DataGraft: One-Stop-Shop for Open Data Management

Tracking #: 1428-2640

Authors: 
Dumitru Roman
Nikolay Nikolov
Antoine Pultier
Dina Sukhobok
Brian Elvesæter
Arne Berre
Xianglin Ye
Marin Dimitrov
Alex Simov
Momchill Zarev
Rick Moynihan
Bill Roberts
Ivan Berlocher
Seon-Ho Kim
Tony Lee
Amanda Smith
Tom Heath

Responsible editor: 
Rinke Hoekstra

Submission type: 
Tool/System Report
Abstract: 
This paper introduces DataGraft (https://datagraft.net/) – a cloud-based platform for data transformation and publishing. DataGraft was developed to provide better and easier to use tools for data workers and developers (e.g., open data publishers, linked data developers, data scientists) who consider existing approaches to data transformation, hosting, and access too costly and technically complex. DataGraft offers an integrated, flexible, and reliable cloud-based solution for hosted open data management. Key features include flexible management of data transformations (e.g., interactive creation, execution, sharing, and reuse) and reliable data hosting services. This paper provides an overview of DataGraft focusing on the rationale, key features and components, and evaluation.
Full PDF Version: 
Tags: 
Reviewed

Decision/Status: 
Accept

Solicited Reviews:
Click to Expand/Collapse
Review #1
Anonymous submitted on 05/Aug/2016
Suggestion:
Accept
Review Comment:

The paper presents a tool for managing open datasets in a cloud-based platform, dubbed Datagraft.
Using the tool, it is possible to define, execute and monitor pipelines for publishing raw data as open data or linked data. The main components (backend and frontend) were introduced.
The paper was submitted as 'Tools and Systems Report'. It is reviewed considering two dimensions: (1) Quality, importance, and impact of the described tool or system; and (2) Clarity, illustration, and readability of the describing paper, which shall convey to the reader both the capabilities and the limitations of the tool. In this case, the points listed below should be improved for accepting the paper.

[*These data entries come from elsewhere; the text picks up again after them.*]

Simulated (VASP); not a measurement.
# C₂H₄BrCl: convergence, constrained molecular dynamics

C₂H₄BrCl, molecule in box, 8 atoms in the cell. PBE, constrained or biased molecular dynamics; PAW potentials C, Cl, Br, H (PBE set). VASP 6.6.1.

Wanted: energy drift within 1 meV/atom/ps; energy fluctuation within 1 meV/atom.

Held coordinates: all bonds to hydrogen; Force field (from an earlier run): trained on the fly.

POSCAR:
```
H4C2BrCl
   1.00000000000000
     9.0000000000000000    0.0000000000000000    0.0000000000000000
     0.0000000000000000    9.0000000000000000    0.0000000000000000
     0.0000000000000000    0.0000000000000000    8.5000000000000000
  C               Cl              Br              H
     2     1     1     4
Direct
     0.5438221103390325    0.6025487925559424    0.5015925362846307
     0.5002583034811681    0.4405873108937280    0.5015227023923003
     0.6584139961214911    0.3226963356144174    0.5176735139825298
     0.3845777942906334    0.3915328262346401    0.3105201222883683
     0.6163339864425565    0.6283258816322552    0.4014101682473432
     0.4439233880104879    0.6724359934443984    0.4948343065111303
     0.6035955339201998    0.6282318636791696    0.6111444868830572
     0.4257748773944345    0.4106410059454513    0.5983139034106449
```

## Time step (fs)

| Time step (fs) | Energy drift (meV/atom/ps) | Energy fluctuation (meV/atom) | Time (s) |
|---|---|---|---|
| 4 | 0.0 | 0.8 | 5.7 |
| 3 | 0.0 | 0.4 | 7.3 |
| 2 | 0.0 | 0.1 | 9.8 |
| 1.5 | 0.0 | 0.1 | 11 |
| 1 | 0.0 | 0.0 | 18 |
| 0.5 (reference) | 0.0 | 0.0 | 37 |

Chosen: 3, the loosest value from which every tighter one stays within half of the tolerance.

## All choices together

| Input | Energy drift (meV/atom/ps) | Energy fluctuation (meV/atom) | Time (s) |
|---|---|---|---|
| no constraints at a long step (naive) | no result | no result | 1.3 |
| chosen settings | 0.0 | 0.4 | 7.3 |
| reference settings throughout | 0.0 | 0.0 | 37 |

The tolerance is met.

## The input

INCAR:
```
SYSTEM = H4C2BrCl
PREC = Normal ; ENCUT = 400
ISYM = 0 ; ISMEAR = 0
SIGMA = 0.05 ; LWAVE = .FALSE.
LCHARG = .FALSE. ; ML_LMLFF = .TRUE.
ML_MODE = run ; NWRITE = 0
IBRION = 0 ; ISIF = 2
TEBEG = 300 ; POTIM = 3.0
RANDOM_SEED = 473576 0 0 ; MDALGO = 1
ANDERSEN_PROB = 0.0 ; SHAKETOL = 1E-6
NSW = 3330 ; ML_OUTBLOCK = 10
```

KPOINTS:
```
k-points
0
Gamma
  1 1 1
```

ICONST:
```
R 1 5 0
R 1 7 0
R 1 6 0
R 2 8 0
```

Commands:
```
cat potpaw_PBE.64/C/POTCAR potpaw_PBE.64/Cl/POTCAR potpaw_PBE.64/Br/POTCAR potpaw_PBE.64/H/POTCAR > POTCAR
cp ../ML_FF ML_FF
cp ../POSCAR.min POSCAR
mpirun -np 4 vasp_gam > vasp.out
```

I consider that all my comments have been satisfactorily corrected after the first review (http://www.semantic-web-journal.net/content/datagraft-one-stop-shop-open... - Review #2). Therefore, I vote for the acceptance of the article in this journal.

Review #2
By Christophe Guéret submitted on 18/Aug/2016
Suggestion:
Accept
Review Comment:

The paper is a revised submission describing a could-based solution for managing data in a DBaaS way. Compared to the original submission the authors did a significant work in addressing the comments they receive. The present version of the submission is clearer and more convincing. On a personal note I appreciate that the authors when down to actually working on the spreadsheet I gave as an example to prove DataGraft can deal with it.

Review #3
By Wouter Beek submitted on 07/Sep/2016
Suggestion:
Minor Revision
Review Comment:

This manuscript was submitted as 'Tools and Systems Report' and should be reviewed along the following dimensions: (1) Quality, importance, and impact of the described tool or system (convincing evidence must be provided). (2) Clarity, illustration, and readability of the describing paper, which shall convey to the reader both the capabilities and the limitations of the tool.

I would like to thank the authors for clear answers to almost all of
my questions and concerns! For me only two points remain. I believe
these should be easy to address by the authors in a minor revision:

- I was unable to find the definitions of terms like ‘cleaning’ and
‘preparing’, etc. in the revised paper.

- IIUC then the authors claim that quantitative evaluation of the
platform requires the construction of a benchmark for
cloud-services. While I do see the benefits of such a benchmark,
e.g., making it easy to compare systems with one another, I do not
believe that in absence of such a benchmark researchers should not
quantitatively evaluate the systems they build at all. For
instance, the number of concurrent users per node, the number and
size of transformations that is supported within a given time
unit, etc. are all things that can be measured without a
benchmark. The authors must have these, or very similar, numbers
because they are needed to configure the load balancing and other
properties of the cloud-hosted solution. It may also be possible
to mention how many users are currently using the system. This at
least gives an inkling of the viability of DataGraft as a
sufficiently scalable multi-user platform.

Thank you for clarifying the impact / external (re)use of the
DataGraft platform. IIUC the impact ATM mainly concerns reuse of
various software components that constitute DataGraft, but there are
also indications that the platform is being used outside of the
original development context.

The distinction between web- and cloud-hosted as well as the
distinction between cloud-based and cloud-hosted solutions was not so
clear to me before. This clarifies the delta WRT the LOD2 stack very
well.

Thanks for clarifying the benefit of pure / side effect-less functions
for data transformations. I understand now some of the claims

BTW, I'm impressed by the ability of the DataGraft platform to
clean/transform the ‘volkstellingen’ CSV.